Armed with primitive weapons and homemade boobytraps, a group of grizzled, geriatric war vets barricade themselves inside a bar under attack from rabid droves of feral, drug-fuelled hoodlums.
This is the effortlessly simple premise of VFW (Veterans from Foreign Wars) and director Joe Begos doesn’t waste any time pretending his feature is a vehicle for deeper metaphors or societal critiques. VFW is handcrafted like Robert Rodriguez’s Machete or Rob Zombie’s House of 1,000 Corpses, as a devout homage to the subgenres that inspired it (in the case of VFW, dystopian science fiction and splatter movies).
The sensational violence is reminiscent of paragons like Braindead and Evil Dead II while the unrefined combat which takes place exclusively in the gloomy bar and its car park is homogenous with From Dusk Till Dawn and The Warriors. The enemies — dehumanised as “an army of braindead animals” — are ordained like henchmen from 1980s Stallone and Schwarzenegger action movies. But do all of these elements work symbiotically together?

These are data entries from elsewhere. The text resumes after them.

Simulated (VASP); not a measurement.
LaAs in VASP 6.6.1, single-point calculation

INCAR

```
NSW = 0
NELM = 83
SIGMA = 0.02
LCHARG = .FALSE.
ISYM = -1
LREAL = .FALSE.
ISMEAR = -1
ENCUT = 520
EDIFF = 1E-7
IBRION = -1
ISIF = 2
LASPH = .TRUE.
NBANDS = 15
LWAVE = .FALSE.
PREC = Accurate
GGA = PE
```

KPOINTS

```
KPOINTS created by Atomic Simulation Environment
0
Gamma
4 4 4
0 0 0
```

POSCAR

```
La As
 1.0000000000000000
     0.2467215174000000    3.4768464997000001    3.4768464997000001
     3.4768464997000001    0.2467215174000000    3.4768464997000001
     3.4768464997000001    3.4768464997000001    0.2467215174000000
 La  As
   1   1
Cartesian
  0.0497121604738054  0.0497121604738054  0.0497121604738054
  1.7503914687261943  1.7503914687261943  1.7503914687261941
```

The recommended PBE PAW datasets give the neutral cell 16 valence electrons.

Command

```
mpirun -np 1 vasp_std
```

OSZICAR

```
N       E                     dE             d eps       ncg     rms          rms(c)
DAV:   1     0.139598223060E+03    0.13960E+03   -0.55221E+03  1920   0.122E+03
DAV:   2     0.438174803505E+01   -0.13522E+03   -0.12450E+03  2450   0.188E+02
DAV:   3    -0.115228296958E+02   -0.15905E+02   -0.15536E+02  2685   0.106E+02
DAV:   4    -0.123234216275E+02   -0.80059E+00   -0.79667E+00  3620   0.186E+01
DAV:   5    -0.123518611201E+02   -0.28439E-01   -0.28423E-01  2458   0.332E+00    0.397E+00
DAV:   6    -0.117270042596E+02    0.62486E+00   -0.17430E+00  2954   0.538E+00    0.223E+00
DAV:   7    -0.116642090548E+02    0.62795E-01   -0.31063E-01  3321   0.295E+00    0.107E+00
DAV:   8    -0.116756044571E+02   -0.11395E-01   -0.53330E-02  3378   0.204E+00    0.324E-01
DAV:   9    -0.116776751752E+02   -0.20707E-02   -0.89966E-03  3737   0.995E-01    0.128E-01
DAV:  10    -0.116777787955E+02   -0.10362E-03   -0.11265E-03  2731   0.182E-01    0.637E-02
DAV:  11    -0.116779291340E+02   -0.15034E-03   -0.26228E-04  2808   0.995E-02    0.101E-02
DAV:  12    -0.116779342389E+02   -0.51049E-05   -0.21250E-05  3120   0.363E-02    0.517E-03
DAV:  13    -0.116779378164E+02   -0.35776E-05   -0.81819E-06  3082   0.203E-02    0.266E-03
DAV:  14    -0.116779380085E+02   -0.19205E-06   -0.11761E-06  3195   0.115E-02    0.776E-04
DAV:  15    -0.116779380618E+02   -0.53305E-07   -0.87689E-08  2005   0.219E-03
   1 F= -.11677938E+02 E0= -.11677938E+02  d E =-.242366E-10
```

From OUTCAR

It can be argued that VFW is an uninventive melee of genres, too frightened to deviate from the established cues of its beloved source material, but this would be short-sighted. With its gritty cinematography, amplified violence and John Carpenter-esque soundtrack, VFW is a gruesomely entertaining bloodbath that oozes with nostalgia. It radiates the simple joy of unadulterated fun. With darkly comedic performances from the likes of Stephen Lang and Fred Williamson, the cast understand what Begos wants to achieve. VFW might not earn any awards for its originality, but devotees of the genres Begos is gallantly repurposing will praise him for this 90-minute slugfest.